April 18 (UPI) -- Iran and Russia, two oil producers that are the target of U.S. sanctions, could establish a solid partnership in the energy sector, Iran's oil minister said.
Iranian Oil Minister Bijan Zangeneh said a new relationship is forming with Russia's state-owned exploration and production company Zarubezhneft. Under the terms of a new petroleum contract, the minister said both sides would work to enhance the oil recovery from fields in the west of the country.
"For the first time, a renowned Russian company is helping develop Iranian oil fields," the minister was quoted by the official Islamic Republic News Agency as saying.
Russian energy company Gazprom Neft signed a memorandum of understanding last year with Iran's Oil Industries' Engineering & Construction firm. The agreement confirmed the mutual interest in combining forces in the preliminary assessment and investigation of the geological potential of oil fields in Iran.
That memorandum, signed last year, came as both sides faced pressure from U.S. lawmakers. In July, the U.S. House of Representatives, in a 419-3 vote, opted to toughen sanctions on Iran, North Korea and Russia. House Speaker Paul Ryan said the measure "tightens the screws on our most dangerous adversaries."
Russian officials and energy company representatives have been under pressure from U.S. lawmakers for meddling in elections last year, an accusation the Kremlin denies. Next month, U.S. President Donald Trump could break the terms of a multilateral nuclear agreement with Iran by denying a sanctions waiver.

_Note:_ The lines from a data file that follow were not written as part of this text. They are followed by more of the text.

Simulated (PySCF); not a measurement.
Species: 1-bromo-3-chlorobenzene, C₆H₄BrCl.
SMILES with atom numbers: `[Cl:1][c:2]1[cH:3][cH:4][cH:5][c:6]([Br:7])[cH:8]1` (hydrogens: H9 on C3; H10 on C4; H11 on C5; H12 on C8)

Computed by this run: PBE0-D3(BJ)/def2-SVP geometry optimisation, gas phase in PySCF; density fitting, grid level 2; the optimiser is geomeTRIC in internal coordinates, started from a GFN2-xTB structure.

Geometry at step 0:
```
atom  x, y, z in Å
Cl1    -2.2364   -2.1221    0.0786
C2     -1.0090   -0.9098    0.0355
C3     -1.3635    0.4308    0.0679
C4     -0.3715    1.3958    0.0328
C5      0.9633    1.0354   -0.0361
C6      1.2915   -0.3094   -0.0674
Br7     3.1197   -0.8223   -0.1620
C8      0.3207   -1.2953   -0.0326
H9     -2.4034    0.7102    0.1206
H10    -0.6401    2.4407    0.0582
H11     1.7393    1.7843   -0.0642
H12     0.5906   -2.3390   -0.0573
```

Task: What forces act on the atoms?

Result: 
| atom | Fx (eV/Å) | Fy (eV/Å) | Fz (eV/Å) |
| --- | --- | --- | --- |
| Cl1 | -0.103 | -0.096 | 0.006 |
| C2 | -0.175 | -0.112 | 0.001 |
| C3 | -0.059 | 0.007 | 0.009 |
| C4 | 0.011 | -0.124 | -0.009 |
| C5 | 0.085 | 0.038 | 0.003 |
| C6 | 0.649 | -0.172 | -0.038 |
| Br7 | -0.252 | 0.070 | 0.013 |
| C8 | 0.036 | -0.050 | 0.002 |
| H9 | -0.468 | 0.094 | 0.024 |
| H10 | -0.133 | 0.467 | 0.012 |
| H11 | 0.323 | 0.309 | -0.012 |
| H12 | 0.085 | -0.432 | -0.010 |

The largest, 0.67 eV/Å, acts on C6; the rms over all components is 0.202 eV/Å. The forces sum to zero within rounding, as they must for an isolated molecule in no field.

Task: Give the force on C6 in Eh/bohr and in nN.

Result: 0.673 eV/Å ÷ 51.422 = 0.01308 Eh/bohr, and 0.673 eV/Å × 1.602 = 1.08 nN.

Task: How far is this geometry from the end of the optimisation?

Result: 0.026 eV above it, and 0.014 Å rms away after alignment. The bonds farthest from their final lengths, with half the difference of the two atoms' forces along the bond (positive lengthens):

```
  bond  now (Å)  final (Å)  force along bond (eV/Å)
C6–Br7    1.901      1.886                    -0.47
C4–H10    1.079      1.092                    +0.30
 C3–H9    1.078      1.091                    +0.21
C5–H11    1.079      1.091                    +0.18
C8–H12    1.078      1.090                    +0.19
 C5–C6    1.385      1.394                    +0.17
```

Zangeneh said new agreement with Russian partners could yield another 67 million barrels from two western oil fields. At today's price for Brent crude oil, that would yield more than $4.5 billion in Iranian revenue if sold on the open market.
The minister added that negotiations were already underway with big Russian oil producers like Lukoil and Gazprom Neft, the petroleum arm of Russian major Gazprom.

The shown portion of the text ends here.